Light My Fire: U.S. Equity Third Quarter Earnings Preview 

Article by: Jay Peters
October 11, 2024

The time to hesitate is through

“Light My Fire” – The Doors

As equity markets enter the final quarter of 2024, treading cautiously and digesting the best start to an election year on record, investors are hoping third-quarter earnings results will, as Jim Morrison sang, “light my fire” and provide the fuel for further upside to close out the year.

In our view, this will be a critical corporate earnings season, where analysts and investors will have to square lofty valuations and expectations with the reality of a potentially slowing economy and continued pressures on profitability. Ultimately, solid fundamental performance and guidance could provide a much-needed positive catalyst, generating support for today’s elevated valuations and allowing markets to close out 2024 with continued momentum.

As the chart below illustrates, long-term price appreciation in equities is almost entirely driven by underlying earnings growth, one of the reasons why the forward earnings outlook remains a critical consideration in evaluating the path of the S&P500. While “profits drive price” in the long run, in shorter time periods, price appreciation can often outpace underlying earnings growth, which is largely influenced by the expectations of future profit generation, as we have seen over the past year. With the S&P500 having gained 40% since the October 2023 lows (60% of which has come from multiple expansion), we believe healthy underlying earnings growth in the coming quarters will be vital if markets are to continue their positive momentum. 

Source: Bloomberg, NewEdge Wealth, as of 9/30/24

Setting The Table

In addition to helping support the robust market performance over the past year, we believe this earnings season will be critical due to the aggressive assumptions that are baked into 2025 estimates. Despite a recent slowdown in economic activity, earnings estimates for 2025 have trended higher over the past year, with consensus bottom-up EPS estimates now standing at $275 (down slightly from a peak of $277 in August), which would imply 13% YoY growth. Within this forecast is an assumption that we will see 120bps of operating margin expansion for the overall index in 2025, with consensus expectations of a record 16.8% operating margins. This level is over 100bps higher than the prior record operating margin posted in 2021 (a year that saw 15% revenue growth and a 7% increase in inflation, which provided the cover for many companies to raise prices).

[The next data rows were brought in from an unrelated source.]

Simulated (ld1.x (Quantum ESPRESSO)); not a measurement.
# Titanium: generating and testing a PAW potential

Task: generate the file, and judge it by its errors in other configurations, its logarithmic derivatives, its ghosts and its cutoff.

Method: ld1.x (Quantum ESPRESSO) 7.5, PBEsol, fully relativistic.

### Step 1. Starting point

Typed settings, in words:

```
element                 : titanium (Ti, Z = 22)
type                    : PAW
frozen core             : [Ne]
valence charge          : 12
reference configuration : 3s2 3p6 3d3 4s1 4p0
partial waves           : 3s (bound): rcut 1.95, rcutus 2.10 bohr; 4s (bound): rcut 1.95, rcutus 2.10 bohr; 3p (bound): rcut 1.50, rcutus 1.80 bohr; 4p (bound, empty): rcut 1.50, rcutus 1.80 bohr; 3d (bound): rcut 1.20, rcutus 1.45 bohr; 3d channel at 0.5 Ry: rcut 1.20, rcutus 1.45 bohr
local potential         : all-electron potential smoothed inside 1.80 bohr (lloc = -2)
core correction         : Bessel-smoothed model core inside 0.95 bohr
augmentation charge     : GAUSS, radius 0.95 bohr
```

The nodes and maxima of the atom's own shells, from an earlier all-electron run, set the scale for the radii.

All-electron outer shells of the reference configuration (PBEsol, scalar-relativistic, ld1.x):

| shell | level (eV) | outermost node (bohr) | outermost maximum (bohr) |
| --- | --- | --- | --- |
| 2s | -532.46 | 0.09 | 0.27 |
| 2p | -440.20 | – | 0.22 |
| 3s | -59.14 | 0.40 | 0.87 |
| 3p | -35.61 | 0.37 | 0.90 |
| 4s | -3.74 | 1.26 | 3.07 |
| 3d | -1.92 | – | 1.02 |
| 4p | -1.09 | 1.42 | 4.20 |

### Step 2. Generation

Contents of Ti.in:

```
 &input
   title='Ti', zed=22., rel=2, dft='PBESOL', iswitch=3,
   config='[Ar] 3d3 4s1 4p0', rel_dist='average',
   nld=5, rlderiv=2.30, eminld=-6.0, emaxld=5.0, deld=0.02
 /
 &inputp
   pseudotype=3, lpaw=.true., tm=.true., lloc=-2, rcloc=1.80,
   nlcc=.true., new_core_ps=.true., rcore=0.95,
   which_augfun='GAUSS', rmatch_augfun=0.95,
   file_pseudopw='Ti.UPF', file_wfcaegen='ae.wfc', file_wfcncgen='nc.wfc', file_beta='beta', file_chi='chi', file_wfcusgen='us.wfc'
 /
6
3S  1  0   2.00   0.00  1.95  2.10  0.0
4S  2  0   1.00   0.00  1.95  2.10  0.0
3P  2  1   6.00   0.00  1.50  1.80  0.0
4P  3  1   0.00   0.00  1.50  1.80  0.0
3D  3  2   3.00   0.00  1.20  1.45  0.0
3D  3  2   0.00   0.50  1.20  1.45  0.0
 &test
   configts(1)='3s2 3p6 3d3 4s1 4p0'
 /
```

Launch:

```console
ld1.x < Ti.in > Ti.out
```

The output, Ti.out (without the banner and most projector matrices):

This quarter’s results and guidance will certainly provide insight into the ability of companies to meet these lofty assumptions, and any potential weakness could throw cold water on the recent optimism priced into the market, making these forward estimates seem further out of reach.

Source: Bloomberg, NewEdge Wealth, as of 10/10/24

Third Quarter Index Level Expectations & Trends

For Q3 2024, the estimated YoY EPS growth rate for the S&P500 stands at 4.2%, and while this would mark our 5th straight quarter of positive EPS growth, it is a substantial slowdown from the 13% YoY EPS growth we saw in Q2. Further, this measly 4.2% is about half the level of underlying growth analysts expected just three months ago.

While these negative revisions do set a lower bar for earnings beats, they ultimately reflect softer economic activity, and while GDP estimates have recently ticked higher, the reality is that profit growth remains somewhat elusive.

In terms of revenues, consensus estimates stand at 4.7% growth YoY. This is a slight downshift from the second quarter’s 5% YoY growth, but it is in line with the average revenue growth rate over the last several quarters, and broadly corporate revenues continue to track U.S. nominal GDP growth.

Turning to profitability metrics, consensus expectations are for a 410bps increase in index-level gross margins and an 80bps increase in index-level operating margins YoY. If these estimates are achieved in Q3, it would mark the best quarter of YoY margin expansion in three years and certainly set a positive tone for 2025.

In our view, this increase in overall corporate profitability illustrates the skill of many corporate management teams. These leadership teams remain adept at passing on modest price increases and effectively managing input costs, despite falling inflation and more price-conscious consumers. At the same time, the disconnect between gross and operating margin expansion illustrates how a tight labor market and payroll expenses, often the largest operational expense for a company, remain a substantial headwind to overall profitability.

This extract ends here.